# oximedia-gpu TODO
## Current Status
- 60+ source files across core GPU ops, compute pipeline, memory management, kernels, and synchronization
- WGPU-based cross-platform GPU acceleration (Vulkan, Metal, DX12, WebGPU)
- Operations: RGB/YUV color conversion (BT.601/709/2020), bilinear/bicubic scaling, Gaussian blur, sharpen, edge detect, DCT/IDCT
- Kernel modules: color conversion, convolution, filter, resize, reduce, transform
- Memory: allocator, pool, managed buffers, buffer copy, upload queue
- Pipeline: compute pipeline manager, dispatch, shader compiler, pipeline cache
- Sync: fences, semaphores, barriers, events, fence pool, GPU timer
- Profiling: gpu_profiler, gpu_stats, occupancy, workgroup sizing
- Video: histogram, motion detection, video frame processor, tone mapping, denoising
- CPU fallback backend available
- Dependencies: wgpu, bytemuck, rayon, pollster, parking_lot
## Enhancements
- [ ] Replace `expect("Failed to create GPU context")` in `Default for GpuContext` with a non-panicking alternative
- [ ] Add BT.2020 and BT.2100 color space support to `ops/colorspace.rs` for HDR content
- [x] Implement Lanczos scaling filter in `ops/scale.rs` alongside bilinear and bicubic
- [ ] Enhance `ops/denoise.rs` with GPU-accelerated bilateral filter and NLM denoising
- [x] Add configurable workgroup size auto-tuning in `workgroup.rs` based on device limits
- [ ] Improve `shader_cache.rs` with disk-persistent shader cache (currently memory-only)

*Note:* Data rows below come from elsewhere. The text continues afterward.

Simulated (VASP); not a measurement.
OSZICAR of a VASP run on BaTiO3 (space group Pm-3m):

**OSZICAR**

- [x] Enhance `memory_pool.rs` with defragmentation and compaction for long-running sessions
- [ ] Add proper error propagation in `ops/` functions instead of internal panics
- [ ] Implement `compute_dispatch.rs` indirect dispatch for data-dependent workload sizes
- [ ] Add async compute queue support in `queue.rs` for overlapping compute and transfer
## New Features
- [ ] Implement GPU-accelerated AV1/VP9 motion estimation using compute shaders
- [x] Add GPU-based SSIM/PSNR quality metric computation in `compute_kernels.rs`
- [ ] Implement GPU histogram equalization and tone curve application
- [ ] Add GPU-accelerated optical flow computation for motion interpolation
- [x] Implement GPU-based chroma subsampling (4:2:0, 4:2:2 conversion)
- [ ] Add multi-GPU load balancing with automatic frame distribution
- [ ] Implement GPU-based film grain synthesis matching `oximedia-denoise` grain model
- [ ] Add GPU-accelerated image compositing with alpha blending and blend modes
- [ ] Implement GPU-based perspective transform and lens distortion correction
## Performance
- [ ] Profile and optimize `ops/filter.rs` Gaussian blur with separable two-pass implementation
- [ ] Add shared memory (workgroup local) optimization to convolution kernels
- [ ] Implement double-buffered GPU command submission to overlap CPU/GPU work
- [ ] Optimize `texture.rs` TexturePool with LRU eviction for bounded memory usage
- [ ] Add pipeline barrier optimization in `pipeline.rs` to minimize GPU stalls
- [ ] Implement sub-allocation within large buffers in `buffer_pool.rs` to reduce bind overhead
- [ ] Profile `compute_pass.rs` dispatch overhead and batch small dispatches together
## Testing
- [ ] Add GPU vs CPU output comparison tests for all operations (verify correctness within tolerance)
- [ ] Test `ops/colorspace.rs` with known color conversion test vectors (BT.601, BT.709)
- [ ] Test `ops/scale.rs` with known downscale/upscale reference images
- [ ] Add memory leak tests for `memory_pool.rs` and `buffer_pool.rs` (allocate/free cycles)
- [ ] Test multi-GPU device selection and fallback behavior
- [ ] Add performance regression benchmarks for core operations (color convert, scale, blur)
- [ ] Test `shader_cache.rs` invalidation when shader source changes
## Documentation
- [ ] Document supported GPU backends and their feature differences
- [ ] Add performance benchmarks table comparing GPU vs CPU for each operation
- [ ] Document the shader compilation and caching pipeline